Splendour
Golden Age of North German Organ Music
Organ Music & Vocal Works by Buxtehude, Hassler, Praetorius & Scheidemann
Kei Koito, Il Canto di Orfeo
Deutsche Harmonia Mundi, 88985437672. 73’15
This CD features a comprehensive survey of the important 17th -century North German School of organist composers, broadly covering the generations of composers between the Hamburg Sweelinck pupils and Buxtehude. The latter’s predecessor in Lübeck, Franz Tunder, opens the programme with his ebulient Praeludium in g. The programme then broadly follows the format of a organ chorale prelude followed by the relevent chorale, sung by the Italian choir Il Canto di Orfeo, directed by Gianluca Capuano. The organ used is the well-known 1624 Hans Scherer instrument in the Stephanskirche, Tangermünde, Germany, a splendid example of the early 17th-century North German organ building tradition. It’s impressive range of colours and textures are explored to the full in Kei Koito’s choice of registrations.
It is particularly interesting to hear a couple of pieces by Hieronymus Praetorius, father of two of the Sweelinck pupils, also represented on this disc. Hieronymus Praetorius challenges the myth the Sweelinck was solely responsible for influenced the North German organ composers of the 17th-century, as he represents an existing and well-established musical tradition.
One interesting example of the craft of the North German organist is Scheidemann’s organ intabulation of Hassler’s Alleluja, laudem dicite Deo nostro, followed by the sung motet. The practice of intabulating motets goes back to the previous century or before. In Hamburg the main city churches had their own organists, but the city choir circulated round. When the choir was not there, the organist was expected to play the motet for the day, a practice the produced some wonderful pieces, of which Scheidemann’s surviving examples are amongst the most important. His following Fantasia in d (WV 83) with its little rising chromatic motif, demonstrated the meantone temperament of the organ as well as the sparkling sounds of the organ.
Many of the chorale-based organ pieces are short extracts from longer pieces so, although the spread of composers is impressively wide, it doesn’t really reflect the performing style of the time. A hymn with several sung verses, would often have a number of interspersed organ verses reflecting and musically commentating on the text of the hymn. Some of these individual verses can be as long as 15 minutes or more.
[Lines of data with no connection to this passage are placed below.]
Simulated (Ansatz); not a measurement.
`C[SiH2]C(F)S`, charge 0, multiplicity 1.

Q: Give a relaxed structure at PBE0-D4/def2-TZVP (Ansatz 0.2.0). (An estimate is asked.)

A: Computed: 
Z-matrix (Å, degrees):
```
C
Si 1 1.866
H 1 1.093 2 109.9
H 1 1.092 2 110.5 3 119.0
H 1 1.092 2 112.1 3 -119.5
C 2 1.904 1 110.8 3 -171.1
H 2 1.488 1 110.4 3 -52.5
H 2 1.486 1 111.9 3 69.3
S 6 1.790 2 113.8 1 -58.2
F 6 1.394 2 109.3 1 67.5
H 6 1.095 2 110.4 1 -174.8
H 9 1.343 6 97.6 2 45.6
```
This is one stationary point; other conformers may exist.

The detailed CD liner notes need the reinforcement of information found on the performer’s website. This includes registrations for the individual pieces. The CD booklet gives no information about the Italian choir Il Canto di Orfeo, although you can find a link in the website. Their contribution was recorded several months later in Milan, but they have succesfully adopted the high organ pitch of a’=486Hz and the meantone tuning. Their singing is generally very effective, although the few chanted verses seem a little hesitant. As an Italian choir specialising in Italian early music, it is no surprise that their vocal style is very different from that of North Germany, then and now.
Kei Koito’s playing is imaginative, inventive, and individual. She has an occasionally rather mannered approach to timing and articulation, and adds several added flourishes and twiddles which I am not entirely convinced would have formed part of the technique of the composers. Recording organs is not easy, and I am not sure if the right balance between detail and surrounding acoustic has been achieved here. The organ sounds a little distant and lost in the rather bloomy acoustic of the large building. It may have been recorded from where a listener would hear it, but our ears have a way of adjusting clarity in a live situation which doesn’t really transfer into recorded sound.